Fri, Jun 16, 2017 - Page 9 News List

The eurozone’s hidden strength

By Daniel Gros

Illustration: Mountain people

For years, the eurozone has been perceived as a disaster area, with discussions of the monetary union’s future often centered on a possible breakup.

When the British voted to leave the EU last year, they were driven partly by the perception of the eurozone as a dysfunctional — and perhaps unsalvageable — project.

However, the eurozone has become the darling of financial markets — and for good reason.

The discovery of the eurozone’s latent strength was long overdue. Indeed, it has been recovering from the crisis of 2011 and 2012.

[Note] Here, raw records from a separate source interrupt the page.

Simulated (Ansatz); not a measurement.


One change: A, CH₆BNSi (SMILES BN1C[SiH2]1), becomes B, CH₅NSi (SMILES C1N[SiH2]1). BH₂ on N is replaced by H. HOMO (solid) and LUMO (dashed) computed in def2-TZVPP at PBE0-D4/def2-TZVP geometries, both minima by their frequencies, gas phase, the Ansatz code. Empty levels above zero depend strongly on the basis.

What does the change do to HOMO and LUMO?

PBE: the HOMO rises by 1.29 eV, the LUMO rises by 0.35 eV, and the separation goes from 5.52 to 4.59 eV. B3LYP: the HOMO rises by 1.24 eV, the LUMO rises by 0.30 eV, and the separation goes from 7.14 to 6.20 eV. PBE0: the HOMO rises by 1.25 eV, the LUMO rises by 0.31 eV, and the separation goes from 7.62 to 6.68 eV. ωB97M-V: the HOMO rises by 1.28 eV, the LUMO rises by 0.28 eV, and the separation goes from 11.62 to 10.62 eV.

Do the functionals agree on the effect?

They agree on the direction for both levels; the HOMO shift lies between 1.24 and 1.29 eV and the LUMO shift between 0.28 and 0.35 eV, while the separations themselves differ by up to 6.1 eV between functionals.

On a per capita basis, its economic growth outpaces that of the US.

The unemployment rate is also declining — more slowly than in the US, but that partly reflects a divergence in labor-force participation trends.

Whereas labor-force participation in the eurozone is on the rise, it has been declining in the US since about 2000. The departure of Americans from the job market reflects what economists call the “discouraged worker” phenomenon, and the trend has accelerated since the recession of 2009.

In principle, declining labor-force participation should also be a problem in the eurozone given the prolonged period of high unemployment that many European workers have faced.

However, in the past five years, 2.5 million people in the eurozone have joined the labor force as 5 million jobs were created, reducing the overall decline in unemployment by half.

Moreover, the eurozone recovery has been sustained, somewhat unexpectedly, even in the absence of continuous fiscal stimulus.

The heated discussions about austerity have been misplaced, with both critics and official cheerleaders overestimating the amount of austerity applied. The average cyclically adjusted fiscal deficit has been about constant since 2014, at about 1 percent of GDP.

Of course, large differences in the fiscal position of individual member states remain, but this is to be expected in such a diverse monetary union. Even France, often considered a weak performer, has deficit and debt levels comparable to those of the US.

A comparison with the US, as well as with Japan, also undercuts the common perception that the eurozone’s fiscal rules, including the (in)famous Stability and Growth Pact and the 2012 “fiscal compact,” have been irrelevant.

True, no nation has been officially reprimanded for excessive deficits or debts, but the clamor over rule breaches at the margin has overshadowed the broad underlying trend toward sound public finances that the fiscal rules have fostered.

All of this suggests that the “soft austerity” pursued in many eurozone nations might have been the right choice after all.

To be sure, the eurozone’s long-term economic strength should not be overestimated. While the average growth rate might remain above 2 percent for the next few years, as the remaining unemployed are absorbed and the long-term trend of older workers rejoining the labor market continues, the pool of unused labor is to eventually be exhausted.

Once the eurozone has reached the so-called “Lewis turning point” — when surplus labor is depleted and wages start to rise — growth rates are to fall to a level that better reflects demographic dynamics.

Those dynamics are not particularly desirable: The eurozone’s working-age population is set to decline by about half a percentage point per year over the next decade at least.